Want to Do DEI Right? Ask Yourself These 5 Questions
Bethaney Wilkinson, founder of The Diversity Gap, shares how to make your diversity, equity and inclusion strategy sustainable and effective.
Introduction by Adenike Olanrewaju
Illustration by Richard A. Chance

In the current social climate, it seems that everyone is trying to embed DEI practices into the way they do business, to varying degrees of success. This is not just a challenge for large corporations, but it’s also one that even small Black-owned businesses should keep top of mind at all points in their business journey and across all industries.

But how can entrepreneurs know that they’re taking the right steps toward useful, impactful DEI efforts? We got the answers from Bethaney Wilkinson, a leading expert in diversity, equity and inclusion who educates business leaders and entrepreneurs on how best to implement mindful, values-driven DEI work in their lines of work.

In an interview with Adenike Olanrewaju for Bloom Season, Wilkinson shares 5 questions all Black business owners must answer as they attempt to incorporate sustainable, effective DEI practices.

5 Questions for sustainable and effective DEI Work
What is my DEI story?

Leaders also don’t always have clarity about their ‘why.’ In the cultural environment we’re in now, it’s easy to hang your hat on the DEI thing because that’s what everyone is talking about; but that’s just not sustainable. Leaders need to have real clarity about their purpose for pursuing diversity, equity, and inclusion so they’re able to show up in the work for the long haul.

One of the first gaps I often see is a business or a leader underestimating just how much time and how many resources are required to go against the grain to create a truly diverse and inclusive and equitable work culture. It’s not a standard business practice so it takes a lot of time, innovation, commitment, and creativity on leadership’s part to incorporate these new practices.

One way to clarify your DEI story is to pay attention to organizations that are doing DEI 'right.' The organizations that I follow that I think are doing the best are often led by women of color. One organization is Creative Reaction Lab. It’s based in St. Louis and is founded by a Black woman named Antionette Carroll. Another is called Liberated Together. It’s located in the Bay Area and is led by Erna Kim Hackett, a biracial Korean woman. I find their work to be the most inspiring and comprehensive because they amplify the needs and perspectives of queer women of color and nonbinary people. I find that those spaces really push us to be better and help to provide a lot of vision and direction in my own DEI practice.

Who am I trying to include and why?

“When people just jump into incorporating diversity practices without knowing why and in an effort to be relevant, it’s not sustainable and you end up commodifying people. And that’s problematic as well. Always ask yourself, ‘Who am I trying to include and why?’

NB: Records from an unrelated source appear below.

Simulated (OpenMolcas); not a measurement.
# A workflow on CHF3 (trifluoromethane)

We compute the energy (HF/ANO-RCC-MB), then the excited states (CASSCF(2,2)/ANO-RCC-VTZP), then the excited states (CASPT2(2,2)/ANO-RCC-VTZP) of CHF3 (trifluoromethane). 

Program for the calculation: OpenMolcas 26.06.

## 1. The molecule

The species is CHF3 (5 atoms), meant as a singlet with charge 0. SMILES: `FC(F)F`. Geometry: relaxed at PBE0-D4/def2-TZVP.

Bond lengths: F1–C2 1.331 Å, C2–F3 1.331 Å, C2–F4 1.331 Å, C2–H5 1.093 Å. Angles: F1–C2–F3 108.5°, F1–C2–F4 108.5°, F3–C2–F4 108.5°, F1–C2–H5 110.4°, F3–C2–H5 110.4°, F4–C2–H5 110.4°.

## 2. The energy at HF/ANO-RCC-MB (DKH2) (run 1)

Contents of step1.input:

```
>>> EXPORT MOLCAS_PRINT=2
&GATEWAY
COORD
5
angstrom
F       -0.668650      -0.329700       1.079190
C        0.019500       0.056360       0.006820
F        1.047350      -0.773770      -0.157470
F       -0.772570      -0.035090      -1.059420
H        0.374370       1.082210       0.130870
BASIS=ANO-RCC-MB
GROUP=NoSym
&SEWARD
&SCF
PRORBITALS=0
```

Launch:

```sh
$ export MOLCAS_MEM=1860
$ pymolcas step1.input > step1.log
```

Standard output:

A helpful barometer for positive impact is the close relationships you have. What's tricky is that it can be weird and performative to amplify true DEI work. If you as a leader have a robust, thoughtful, DEI practice, people on your team and in your community will be able to testify to that.

We get it backward sometimes: We think that if it looks good externally or on social media, then it feels good to people. That’s not always the case. It needs to feel good to people first, and that close relationship—what’s happening on your team, how people are evolving in their own DEI practice and understanding internally—that’s the best gauge for the long-term success of your DEI work.”

“We get it backward sometimes: We think that if it looks good externally or on social media, then it feels good to people.”
Who in my sphere of influence can I partner with to actualize this vision?

“Every company doesn’t need to reflect all the diversity in the world; that’s just not possible. But a community or neighborhood can. A city can. Leaders should ask: How do we link arms with other people so we’re telling a more inclusive story across a larger space and within the walls of our business?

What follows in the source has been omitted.